Top Speed Top Six Naked Streetfighters to consider for beginners
Entering motorcycling, these light and nimble machines can set things straight for youby Sagar Patil, on LISTEN 07:38
A motorcycle with an upright riding position, lacking plastic fairings for that narrow lane splitting ability, and lightweight construction for the ease of flickability is what we are looking for folks entering the world of two-wheels.
Providing confidence before they can get on the big guns, these motorcycles are the perfect choice for urban hooligans, making it easier than the rest to move around traffic and obstacles. Small mistakes on these machines could be classified as affordable and will be a perfect linear learning curve onto becoming a responsible motorcyclist.
That baby is Yamaha’s latest new addition to their naked lineup, ready to take on new riders into this segment. This is a stripped-down version of the YZF-R3 machine and runs on the similar liquid-cooled 321cc parallel-twin with 44 hp and 20 lb-ft of peak torque. The MT gets an upright riding position, outfitted with taller tubular bars rather than the R3’s clip-ons, LED lighting, LCD instrumentation, and more.
It carries over the same diamond-type tubular steel frame as the R3 but gets a KYB 37mm inverted fork and cast-aluminum triple clamp give the bike both a sportier look and feel. A two-pot, piston-and-anvil caliper bites a single, 298 mm front disc, and a one-pot caliper binds the 220 mm rear disc. ABS is standard on the MT-03. MSRP: $4,599.

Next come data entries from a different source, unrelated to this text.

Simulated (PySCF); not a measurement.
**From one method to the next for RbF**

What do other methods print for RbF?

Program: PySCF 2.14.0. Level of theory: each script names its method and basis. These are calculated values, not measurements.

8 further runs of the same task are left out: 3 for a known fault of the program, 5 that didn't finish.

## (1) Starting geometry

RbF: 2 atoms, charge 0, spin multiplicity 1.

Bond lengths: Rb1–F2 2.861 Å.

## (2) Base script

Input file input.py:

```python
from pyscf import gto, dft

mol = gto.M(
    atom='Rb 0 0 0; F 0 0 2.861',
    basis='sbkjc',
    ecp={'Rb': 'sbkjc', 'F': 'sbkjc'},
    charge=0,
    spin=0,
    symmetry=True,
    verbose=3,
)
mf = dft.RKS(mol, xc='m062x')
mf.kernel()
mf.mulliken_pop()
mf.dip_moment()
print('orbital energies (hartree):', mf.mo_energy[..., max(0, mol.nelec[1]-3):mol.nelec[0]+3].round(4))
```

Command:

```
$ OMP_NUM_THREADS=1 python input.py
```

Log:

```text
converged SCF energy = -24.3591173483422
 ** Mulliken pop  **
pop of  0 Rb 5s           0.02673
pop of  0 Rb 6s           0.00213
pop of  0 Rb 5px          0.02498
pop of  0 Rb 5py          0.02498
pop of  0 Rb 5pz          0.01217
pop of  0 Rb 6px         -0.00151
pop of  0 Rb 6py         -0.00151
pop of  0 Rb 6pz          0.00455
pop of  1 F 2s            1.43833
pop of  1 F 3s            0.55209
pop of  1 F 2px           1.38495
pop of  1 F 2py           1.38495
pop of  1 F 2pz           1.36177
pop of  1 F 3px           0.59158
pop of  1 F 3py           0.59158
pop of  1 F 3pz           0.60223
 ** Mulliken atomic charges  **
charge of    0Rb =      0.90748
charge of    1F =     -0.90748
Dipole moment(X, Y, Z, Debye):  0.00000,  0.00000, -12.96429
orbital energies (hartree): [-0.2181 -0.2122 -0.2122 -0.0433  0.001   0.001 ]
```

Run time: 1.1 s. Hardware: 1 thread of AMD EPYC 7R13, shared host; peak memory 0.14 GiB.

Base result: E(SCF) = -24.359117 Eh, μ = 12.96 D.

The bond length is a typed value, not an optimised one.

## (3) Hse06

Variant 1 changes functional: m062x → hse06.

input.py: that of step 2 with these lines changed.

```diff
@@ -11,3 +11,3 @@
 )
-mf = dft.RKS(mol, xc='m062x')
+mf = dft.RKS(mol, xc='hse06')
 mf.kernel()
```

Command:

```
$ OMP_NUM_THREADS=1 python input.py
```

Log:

Although it is the smallest bike from BMW, when it comes to performance, it is anything but small. Perfect for a handful of folks new to motorcycles, it is a rocket trainer for the experienced purists and is sure hell lot of fun for everyone riding on this machine around town. This engine will deliver 34 bhp at 9,500 rpm, with a 10,500 rpm limiter, and a stated maximum torque of 21 lb-ft at 7,500 rpm.
The suspension is well-calibrated and uses the KYB 41 mm inverted forks and a mono-shock. 5-spoke alloy wheels wearing 110/70R17 and 150/60R17 tire keeps un-sprung weight down at the axles. Stopping this is by ByBre (Brembo’s Indian subsidiary) 300mm single disc front brake with radially bolted 4-piston fixed caliper and 240mm rear disc brake with a 2-piston floating caliper. In-house dual-channel ABS is a standard feature. This baby BMW is priced starting at $4,845 (including ABS).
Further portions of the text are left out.